Skip to main content
My Shows
News on your favorite shows, specials & more!

Exclusive: HAZBIN HOTEL's Sam Haft Is Fulfilling Theater Dreams with New Murder Mystery Musical

Haft's new musical, The Con, will come to the Palladium Times Square for one night only in 2027.

By:
Exclusive: HAZBIN HOTEL's Sam Haft Is Fulfilling Theater Dreams with New Murder Mystery Musical

These days, the Helluverse seems to have taken over the mortal world. What began as a Patreon-funded animated project in 2014, Vivienne Medrano’s musical series Hazbin Hotel has become nothing short of a phenomenon. Its rabid fan base can be found across the internet, passionately arguing for their favorite fandom ships on many a discussion forum, or at conventions, wearing one a piece of themed Hot Topic merch.

No small part of its success can be attributed to Sam Haft, one half of the songwriting duo who is responsible for the show’s musical numbers. Together, he and his partner Andrew Underberg have penned over a hundred songs for the series, which have become extremely popular in their own right. But with two successful seasons under his belt (and three more to go), Haft can't claim complete responsibility for the pop culture triumph.

“We have this instinct to lionize creators for their success, but their success is one of the things that they have the least control over. I think you don't choose to have fans; fans choose you to be fans of,” he says. “You're throwing stuff out into the void that you think is good as an artist and then people respond, or they don't. But once it's out of your hands, it is out of your hands.”

Hazbin Hotel centers on Charlie Morningstar, the princess of Hell who nobly attempts to rehabilitate demons to reduce overpopulation in her kingdom. She is joined by an eclectic cast of characters whose opposing goals and belief systems allow room for the series to pose deep ethical questions about good and evil, and the complicated realities of morality. All of this exists within the confines of a darkly comic animated world filled with songs that cross genre, style and musical traditions.

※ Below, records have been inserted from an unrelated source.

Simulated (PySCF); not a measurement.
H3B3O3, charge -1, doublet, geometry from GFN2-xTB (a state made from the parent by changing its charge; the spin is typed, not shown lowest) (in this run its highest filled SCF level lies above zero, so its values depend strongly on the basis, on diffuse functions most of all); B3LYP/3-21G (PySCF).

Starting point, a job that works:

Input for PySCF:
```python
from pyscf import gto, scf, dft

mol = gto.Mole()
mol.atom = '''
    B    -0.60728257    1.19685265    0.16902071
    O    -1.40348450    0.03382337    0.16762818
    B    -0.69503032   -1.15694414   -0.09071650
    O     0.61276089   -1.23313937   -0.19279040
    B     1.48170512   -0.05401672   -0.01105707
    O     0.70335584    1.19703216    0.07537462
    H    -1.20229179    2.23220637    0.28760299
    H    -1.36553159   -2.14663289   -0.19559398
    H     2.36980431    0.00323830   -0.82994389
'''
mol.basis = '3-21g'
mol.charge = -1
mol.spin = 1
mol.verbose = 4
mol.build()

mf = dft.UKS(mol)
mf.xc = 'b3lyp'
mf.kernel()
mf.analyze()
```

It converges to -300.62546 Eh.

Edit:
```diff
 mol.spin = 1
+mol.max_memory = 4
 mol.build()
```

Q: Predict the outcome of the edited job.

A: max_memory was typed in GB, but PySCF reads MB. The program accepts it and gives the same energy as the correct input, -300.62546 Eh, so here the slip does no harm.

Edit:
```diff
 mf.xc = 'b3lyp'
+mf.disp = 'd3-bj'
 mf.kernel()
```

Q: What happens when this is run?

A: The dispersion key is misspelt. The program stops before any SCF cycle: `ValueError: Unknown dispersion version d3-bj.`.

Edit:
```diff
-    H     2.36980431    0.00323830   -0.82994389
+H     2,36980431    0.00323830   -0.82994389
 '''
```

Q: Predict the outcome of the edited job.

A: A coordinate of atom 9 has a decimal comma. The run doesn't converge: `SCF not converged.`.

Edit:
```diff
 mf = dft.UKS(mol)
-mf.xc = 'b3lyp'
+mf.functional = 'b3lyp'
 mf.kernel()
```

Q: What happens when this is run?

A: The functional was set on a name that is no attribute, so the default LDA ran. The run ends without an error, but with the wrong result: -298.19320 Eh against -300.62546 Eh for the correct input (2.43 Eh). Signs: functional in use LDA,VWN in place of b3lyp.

Haft, who went to school for playwriting, leans on his background in exposition, character work, and story development to create very specific musical moments for the show's now-beloved characters. "Essentially, every song is like a scene assignment for a staff writer in a script where it goes, 'Here's the scene that comes before you, here's the scene that comes after you. Here's the character development that needs to occur. Here's the expository beats that we need to hit,' he explains. "There's so much story work that is inherent to what we're doing... The box creates the solution, really. It almost feels like we are not writing a song so much as discovering what song goes there."

Charlie's kingdom found itself on Broadway last year, with an IRL, one-night concert at the Majestic Theatre in October. The event featured many of the show's powerhouse performers, including cast members Erika Hennigsen, Jeremy Jordan, and Christian Borle. Also present was Haft, who juggled roles as a performer in addition to serving as a musical director. Between his offstage and onscreen tasks, he admits it was a stressful day.

"I felt like [I] was Kermit the Frog in The Muppet Show... There's that famous picture of Kermit with his face sort of folding into a fist and I felt that was my energy the entire time... I was in basically a prolonged panic attack all day." 

The concert itself offered a unique opportunity for both the actors and for fans: live performances of the musical numbers from the original cast, many of whom likely hadn't sung them since the studio recordings, with minimal time to rehearse. A New Medium brings new challenges, especially for a song like season one's 'Stayed Gone,' which requires technical and physical feats that had to be translated from animation.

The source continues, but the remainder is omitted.